Refuelling and rendition: Ireland's role in the war on terror
USS Cole, which al-Qaeda bombed in Yemen in 2000. photograph: afp/getty
A report details the level of Ireland’s co-operation with the CIA’s programme of secret flights after 9/11
A report this week by the Open Society Justice Initiative, a human-rights advocacy group, details the co-operation that 54 states, including Ireland, afforded the US Central Intelligence Agency in its secret rendition of terror suspects. Among the European countries most implicated in the CIA’s counterterrorism network are Poland, Lithuania and Romania, which allowed the US intelligence service to run secret prisons, or “black sites”, in their territories.

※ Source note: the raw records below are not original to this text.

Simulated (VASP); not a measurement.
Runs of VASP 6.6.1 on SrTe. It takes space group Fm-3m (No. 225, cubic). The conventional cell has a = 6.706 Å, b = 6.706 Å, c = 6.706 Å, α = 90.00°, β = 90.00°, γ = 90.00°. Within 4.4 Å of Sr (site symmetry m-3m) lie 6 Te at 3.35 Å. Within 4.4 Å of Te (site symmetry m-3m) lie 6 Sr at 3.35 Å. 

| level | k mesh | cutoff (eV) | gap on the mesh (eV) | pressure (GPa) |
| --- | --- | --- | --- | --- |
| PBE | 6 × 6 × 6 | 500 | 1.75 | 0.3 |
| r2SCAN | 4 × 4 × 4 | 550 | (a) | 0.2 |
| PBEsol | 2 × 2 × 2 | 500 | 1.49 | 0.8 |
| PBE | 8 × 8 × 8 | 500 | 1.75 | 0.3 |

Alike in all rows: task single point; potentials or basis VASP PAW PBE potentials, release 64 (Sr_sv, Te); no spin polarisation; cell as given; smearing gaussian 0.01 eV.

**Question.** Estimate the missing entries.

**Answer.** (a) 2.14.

The report, Globalising Torture, provides evidence that Italy, Sweden, Germany and Britain assisted in extrajudicial abductions, participated in follow-up interrogations, or both. Belgium, Spain, Germany, Finland, Denmark and Ireland permitted their airspace and airports to be used for flights associated with rendition flights. Of the pre-2004 EU states, only France, Luxembourg and the Netherlands refused to participate.
By knitting together official sources, court documents and testimony gathered by humans-rights organisations, the report provides the clearest picture yet of Ireland’s role in the so-called war on terror.
Ireland regularly allowed flights associated with the CIA’s rendition programme to stop and refuel at Shannon in the years immediately after the 9/11 attacks. In the largest list compiled to date, the report identifies 136 detainees who were held or transferred illegally by the CIA. It links the apprehension and transfer of three suspects to aircraft and flight schedules that included stopovers at Shannon between 2002 and 2004.
One of the principal sources of evidence against Ireland comes from documents disclosed in a case brought by rendition victims against Jeppesen Dataplan, a US company that provided flight-planning and logistical-support services for CIA flights.
The documents, along with evidence compiled by Amnesty International, indicate the aircraft in which Khaled al-Maqtari, a Yemeni national, was transferred from Baghdad to a black site in Afghanistan refuelled at Shannon airport the day before his transfer.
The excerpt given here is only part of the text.